Teacher's Ramblings

A potpourri of education, politics, family matters, and current events.

Saturday, October 16, 2004

Terrorism Takes Practice

Wretchard writes on what many of us 'know', but are unable to articulate. It's why I believe GW is going to win!

Long before September 11, the Madrid train attack and the massacre of school children in Beslan they were forshadowed by Operation Bojinka, the LRT train attack and the mass abduction of schoolchildren in Basilan. Never heard of them? That's understandable.
Operation Bojinka was a series of planning exercises and dry runs in the Philippines in preparation for the September 11 attacks. Here's how
Wikipedia describes it.

The term can refer to the "airline bombing plot" alone, or that combined with the "Pope assassination plot" and the "CIA plane crash plot". The first refers to a plot to destroy 11 airliners on January 21 and 22, 1995, the second refers to a plan to kill John Paul II on January 15, 1995, and the third refers a plan to crash a plane into the CIA headquarters in Langley, Virginia and other buildings. Operation Bojinka was prevented on January 6 and 7, 1995, but some lessons learned were apparently used by the planners of the September 11 terrorist attacks.

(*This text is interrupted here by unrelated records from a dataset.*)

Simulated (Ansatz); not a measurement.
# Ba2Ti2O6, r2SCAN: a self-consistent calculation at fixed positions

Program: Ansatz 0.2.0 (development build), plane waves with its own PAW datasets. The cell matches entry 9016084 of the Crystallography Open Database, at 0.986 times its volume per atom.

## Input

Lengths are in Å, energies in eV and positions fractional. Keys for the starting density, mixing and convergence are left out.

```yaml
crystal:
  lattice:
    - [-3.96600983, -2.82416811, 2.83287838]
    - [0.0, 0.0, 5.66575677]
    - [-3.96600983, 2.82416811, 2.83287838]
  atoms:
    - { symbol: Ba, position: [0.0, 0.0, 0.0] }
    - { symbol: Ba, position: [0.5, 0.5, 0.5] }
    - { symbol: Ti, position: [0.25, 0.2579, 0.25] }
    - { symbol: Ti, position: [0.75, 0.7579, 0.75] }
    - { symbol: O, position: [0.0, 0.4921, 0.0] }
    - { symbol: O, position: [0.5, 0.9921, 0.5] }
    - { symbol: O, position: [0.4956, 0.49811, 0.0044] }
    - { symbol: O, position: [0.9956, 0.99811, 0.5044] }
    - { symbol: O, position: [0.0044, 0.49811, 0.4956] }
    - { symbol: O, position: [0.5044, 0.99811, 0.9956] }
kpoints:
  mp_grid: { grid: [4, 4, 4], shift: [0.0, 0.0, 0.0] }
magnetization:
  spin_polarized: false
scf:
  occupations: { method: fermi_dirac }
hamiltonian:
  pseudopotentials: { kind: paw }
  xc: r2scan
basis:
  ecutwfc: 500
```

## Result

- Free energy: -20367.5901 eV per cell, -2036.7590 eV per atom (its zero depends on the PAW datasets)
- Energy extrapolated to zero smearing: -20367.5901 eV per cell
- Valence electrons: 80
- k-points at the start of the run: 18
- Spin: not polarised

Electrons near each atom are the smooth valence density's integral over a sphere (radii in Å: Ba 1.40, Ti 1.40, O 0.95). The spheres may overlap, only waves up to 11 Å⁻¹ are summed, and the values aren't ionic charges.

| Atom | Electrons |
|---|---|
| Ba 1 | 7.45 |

I can still see the Dona Josefa apartments, where these outrages were planned, in my mind's eye. It's along FB Harrison near a dusty children's playground not far from the city zoo.

Here is a related article on how many of us know in our 'guts', as JFK has taken to saying, that we have to put security first, http://story.news.yahoo.com/news?tmpl=story&u=/ap/20041016/ap_on_re_us/top_issues&cid=519&ncid=716

WASHINGTON - National security issues such as the war in Iraq (news - web sites) and terrorism are dominating voters' attention in the final weeks before Election Day, Associated Press polling found.

Along with security issues like war and terrorism, the economy and health care were near the top of the list of the nation's most important problems in an AP-Ipsos poll.
National security issues were picked by 55 percent of Americans as the most important problems facing the nation, according to the poll taken in early October — up from 43 percent who named national security issues in an April poll.